Car Free Day celebrates the vibrancy of Vancouver’s diverse neighbourhoods by organizing a multi-site annual arts and culture festival that reclaims traffic thoroughfares as community focused public spaces. This allows artists, local residents, performers, artisans, non-profits, and businesses to interact, engage, and re-imagine spaces normally reserved for vehicle traffic. We continue to be a green and grassroots effort, directed and organized by the local residents in each Car Free Day neighbourhood.
Car Free Day Vancouver began in Grandview-Woodlands with concerns over the Gateway highway widening project and the effects of increasing automobile traffic in the neighbourhood. In the place of traditional protest, the founders of Car Free Commercial Drive created a street festival where those from the neighbourhood could be engaged to rethink the range of uses for neighbourhood streets.
Since 2008, the registered non-profit Car Free Vancouver Society has helped communities in the West End and Main Street put on their own festivals. Keeping to the spirit of the original Car Free Days, each festival is produced by members from these neighbourhoods and thus reflects the talents, aspirations and culture particular to these communities.

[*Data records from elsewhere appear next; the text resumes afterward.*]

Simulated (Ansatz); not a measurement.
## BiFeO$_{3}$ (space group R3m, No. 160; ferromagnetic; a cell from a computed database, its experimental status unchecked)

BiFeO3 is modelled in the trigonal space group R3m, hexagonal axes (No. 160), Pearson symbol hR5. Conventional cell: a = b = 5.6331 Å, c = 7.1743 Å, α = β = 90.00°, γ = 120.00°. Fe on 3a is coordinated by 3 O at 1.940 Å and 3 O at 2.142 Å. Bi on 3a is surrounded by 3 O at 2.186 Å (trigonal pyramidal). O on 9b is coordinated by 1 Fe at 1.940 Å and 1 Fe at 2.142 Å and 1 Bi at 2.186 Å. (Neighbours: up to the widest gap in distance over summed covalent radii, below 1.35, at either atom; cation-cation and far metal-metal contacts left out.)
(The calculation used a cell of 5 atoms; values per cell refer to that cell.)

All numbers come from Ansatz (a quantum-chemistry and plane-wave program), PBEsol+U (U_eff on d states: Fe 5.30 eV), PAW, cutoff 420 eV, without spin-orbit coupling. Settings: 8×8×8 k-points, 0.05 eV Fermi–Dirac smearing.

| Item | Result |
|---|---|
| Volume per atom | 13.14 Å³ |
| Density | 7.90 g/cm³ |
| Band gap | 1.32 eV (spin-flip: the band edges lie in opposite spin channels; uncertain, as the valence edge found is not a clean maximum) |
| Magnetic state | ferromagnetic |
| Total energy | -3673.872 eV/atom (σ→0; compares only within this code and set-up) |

Car Free Day continues to grow in popularity as measured by attendance, footprint and by the numerous ‘best of’ awards from local media including The Georgia Straight, the Vancouver Courier, and the WestEnder.
Car Free Day remains an almost exclusively volunteer run street festival and gratefully acknowledges the help we have received from the City of Vancouver, local artists, our neighbourhood businesses and BIAs, our sustainability partners Vancity, Translink, and Portable Electric, and most of all from the hundreds of neighbourhood volunteers.